Rhein on Energy and Climate

The European Commission has given green light to making available € 1 billion for funding six “clean” power stations trying different technologies for capturing and underground storing of C02 emissions (CCS) across Europe.

It is to be hoped that the European Parliament will rapidly approve the funding proposal despite objections from green NG0s.

In order be able to substantially reduce C02 emissions in the shortest time, humanity has no choice but to test and develop different technologies from nuclear to CCS, wind, solar thermal, PV, biomass and, of course, hydro. None of these technologies is perfect. They all carry risks, suffer from short-comings and are at different stages of maturity. In the end, the market will decide on which technologies will prevail.

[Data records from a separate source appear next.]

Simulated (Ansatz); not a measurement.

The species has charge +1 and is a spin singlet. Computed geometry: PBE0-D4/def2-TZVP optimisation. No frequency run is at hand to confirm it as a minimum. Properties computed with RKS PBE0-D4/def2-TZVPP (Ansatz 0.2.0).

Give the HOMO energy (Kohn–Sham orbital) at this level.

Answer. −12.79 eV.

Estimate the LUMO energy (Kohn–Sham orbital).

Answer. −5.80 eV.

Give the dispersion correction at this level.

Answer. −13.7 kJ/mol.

Read also: Climate Change Lecture Series: An Assessment of Alternative Technologies

In addition, different parts of the earth have to rely on different technology mixes depending on topography, climate conditions and the availability of energy resources.

For the EU, CCS is likely to play only a marginal role, as most EU countries have phased out coal production. But countries like China, India, Australia, USA, Russia, and South-Africa possessing huge coal reserves will not renounce their use because “green activists” in the EU may have a preference for wind or solar energy!

Europe has a century-old experience with coal-fired power plants. It is therefore absolutely appropriate to use that know-how for developing the most efficient and safest means for capturing and storing carbon emissions and selling the technology to utilities across the world.

It is high time to realise that the fight against climate change will also offer huge opportunities for business and employment. Europe has to work to hard to obtain a share of that business. In CCS the USA has taken an advance. In PV technology, China has overtaken Europe as the biggest manufacturer and exporter. In wind technology, Europe is struggling to maintain its advance against rising competition from American and Chinese competition.

The EU should boost its financial support to competing technologies for alternative energies.